Poets don’t typically make for very engaging cinematic protagonists. Even such dramatic lives as those of Allen Ginsburg and Sylvia Plath haven’t resulted in especially gripping movies. But we’ve now had two films about poets—one fictional, one real—open in Portland in the last couple of weeks, and each has its distinct charms.
Jim Jarmusch’s “Paterson” stars Adam Driver as a bus driver who finds inspiration in the quotidian details of his daily life. It’s a testimony to the poet as ordinary guy, and we reviewed it here. Pablo Larrain’s “Neruda,” on the other hand, takes as its subject one of the most larger-than-life figures in 20th century literature, which allows it to be as much about Pablo Neruda’s political and hedonistic exploits as his aesthetic ones.
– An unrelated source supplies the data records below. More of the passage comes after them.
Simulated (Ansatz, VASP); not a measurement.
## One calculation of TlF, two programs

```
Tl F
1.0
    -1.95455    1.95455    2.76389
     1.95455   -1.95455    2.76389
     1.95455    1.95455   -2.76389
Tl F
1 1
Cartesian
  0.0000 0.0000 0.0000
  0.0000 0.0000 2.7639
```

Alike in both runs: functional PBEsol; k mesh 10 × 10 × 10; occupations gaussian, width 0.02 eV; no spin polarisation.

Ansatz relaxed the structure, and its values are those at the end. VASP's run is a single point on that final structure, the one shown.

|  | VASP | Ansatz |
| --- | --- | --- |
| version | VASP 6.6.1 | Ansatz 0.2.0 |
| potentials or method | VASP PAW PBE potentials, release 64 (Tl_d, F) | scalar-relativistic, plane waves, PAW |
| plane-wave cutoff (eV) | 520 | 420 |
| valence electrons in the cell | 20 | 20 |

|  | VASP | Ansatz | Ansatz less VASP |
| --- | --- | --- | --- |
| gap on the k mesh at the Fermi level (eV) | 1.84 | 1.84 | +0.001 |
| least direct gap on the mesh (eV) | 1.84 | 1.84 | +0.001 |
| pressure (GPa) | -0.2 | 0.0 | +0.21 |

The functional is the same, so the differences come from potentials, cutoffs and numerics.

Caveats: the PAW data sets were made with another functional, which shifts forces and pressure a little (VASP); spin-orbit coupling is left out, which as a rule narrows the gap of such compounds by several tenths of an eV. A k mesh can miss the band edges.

The film takes place in the late 1940s, when Neruda was already a well-known poet as well as a Chilean diplomat and Senator. He was also a member of the Communist Party, and in fact a fairly hardcore Stalinist. After Chile’s President, Gabriel González Videla, violently repressed a miner’s strike, Neruda castigated him in a speech on the Senate floor. González Videla subsequently banned the Communist Party and Neruda was threatened with arrest.
The notion of a country’s leading public intellectual going underground to avoid becoming a political prisoner is inherently fascinating these days. You probably have to go back to the 1960s for the closest American analog—Angela Davis or Timothy Leary, maybe. Anyhow, Larrain’s movie follows Neruda, played by Luis Gnecco in a convincing, charismatic impersonation, as he shuttle from one safe house to another, finding time the odd bacchanal now and again while eluding the pursuit of his own Javert, a fictional police inspector played by Gael Garcia Bernal.
In addition to bringing some star power to the project, Garcia Bernal also provides a surprisingly sympathetic antagonist. You almost feel sorry for the rule-bound cop, always a step behind the avuncular, lively poet, who pretty much never stops having fun. If they weren’t foes in a life or death, politically motivated game of cat and mouse, they could probably do alright as a Laurel-and-Hardy-esque comedy duo.
This is Larrain’s second film to open in the last six weeks. He’s also responsible for Natalie Portman’s Oscar-nominated (and hopefully -winning) performance in “Jackie,” and this rapid-fire twofer marks the 40-year-old filmmaker as one of international cinema’s great hopes. His previous films tended to focus, as “Neruda” does, on some of the darker aspects of recent Chilean history.
“Tony Manero” (2008) was about a man living the Pinochet era who grows obsessed with the lead character in “Saturday Night Fever.” “Post Mortem” (2010) takes place during the last days of Salvador Allende’s presidency, before Pinochet’s takeover. And the Oscar-nominated “No” (2012) tells the story of the advertising campaign that helped to defeat Pinochet in a 1988 referendum. Even his last film, “The Club” (2015), which focuses on a seaside home for excommunicated priests, is a metaphor for the crimes of the Pinochet regime. It’s no wonder that “Jackie,” his first American film, centers on one of our 20th-century tragedies.
As a film about poetry, then, “Neruda” may not have much to say. But as a film about poets, and their inevitable entanglements with political reality, it is certainly more timely than its creators even intended.
(“Neruda” opens Friday, January 27, at the Regal Fox Tower and the Kiggins Theatre in Vancouver.)